Fintechs and brokerages are vying for a smaller piece of your investing wallet.

As the value of hot stocks soars beyond what some investors can pay—Amazon is $2,442 per share, Berkshire Hathaway is $278,640 per share—brokerages are attracting new customers by giving investors the ability to buy a fraction of a share.

Fidelity Investments began offering partial stock trades to clients in late January after rival Robinhood announced its fractional trading plans in December. And today Charles Schwab will launch Stock Slices, giving investors the ability to invest in a portion of an S&P 500 stock starting at $5. According to the company, Slices was built in response to burgeoning demand for the so-called FAANG stocks—Facebook, Amazon, Apple, Netflix, Google—the lowest of which, Facebook, currently trades at $225 per share.

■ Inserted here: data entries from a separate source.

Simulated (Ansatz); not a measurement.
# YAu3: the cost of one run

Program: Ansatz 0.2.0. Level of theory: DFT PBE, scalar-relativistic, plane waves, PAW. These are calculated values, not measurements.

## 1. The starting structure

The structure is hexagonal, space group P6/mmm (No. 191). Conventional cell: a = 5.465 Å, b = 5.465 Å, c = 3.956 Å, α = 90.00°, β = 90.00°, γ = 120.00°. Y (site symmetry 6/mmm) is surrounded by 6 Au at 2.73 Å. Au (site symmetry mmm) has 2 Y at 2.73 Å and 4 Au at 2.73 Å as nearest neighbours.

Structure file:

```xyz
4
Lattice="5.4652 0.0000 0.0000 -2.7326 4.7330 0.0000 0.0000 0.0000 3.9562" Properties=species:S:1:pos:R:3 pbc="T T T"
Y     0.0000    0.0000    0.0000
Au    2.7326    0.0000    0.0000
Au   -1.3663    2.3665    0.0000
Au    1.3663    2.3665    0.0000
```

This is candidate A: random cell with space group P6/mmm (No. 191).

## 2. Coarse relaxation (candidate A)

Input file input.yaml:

“We started hearing about investors who are interested in getting into the market and maybe wanted to participate in the FAANG stocks and tech companies, but saw these prices and felt sticker shock,” said Neesha Hathi, chief digital officer at Charles Schwab.

For brokerages, fractional shares could be a significant way to attract new, younger investors that see the high returns tech companies can bring but are wary of dipping a $200 toe into the water. Anthony Noto, CEO of fintech SoFi, told CNBC recently that 40% of trades via its brokerage platform came from fractional shares.

“We believe that the millennial earlier investor would be where the demand would be,” said Hathi.

But in an age of zero commissions, the key for brokerages isn’t simply getting investors to try fractional trading, but persuading them to stick around and sample the rest of a company’s offerings.

The trend toward fractional trading also comes at a time when stock splits—when companies with high share prices fractionalize shares to more affordable levels—have fallen out of favor (Apple is one outlier, having split its stock several times). A higher stock price after all could mean less volatility and a tighter hold on who the owns the shares, as Berkshire Hathaway CEO Warren Buffett famously opined in 1984 letter to shareholders.

Unlike, say, Fidelity, Charles Schwab has constrained its fractional trading to the S&P 500—where it sees the most demand. That also means investors with a taste for risk who hope to invest in yet unprofitable companies for a fraction of the cost won’t be able to invest in Tesla or Spotify, as the index excludes companies that have not reported positive earnings in the most recent four quarters. But Charles Schwab isn’t ruling out a wider net either.

“We would very much be interested in broadening the universe” if clients are interested, said Hathi.

More must-read finance coverage from Fortune:

  • When it comes to earnings, Wall Street has already moved on to 2021
  • How much of the bear market losses have been recovered?
  • These five stocks are eating up your index fund. Here’s a better strategy for investing in this market
  • These stocks may benefit from the resurgence of the Great American Road Trip
  • What happens to an investor’s shares when a company delists?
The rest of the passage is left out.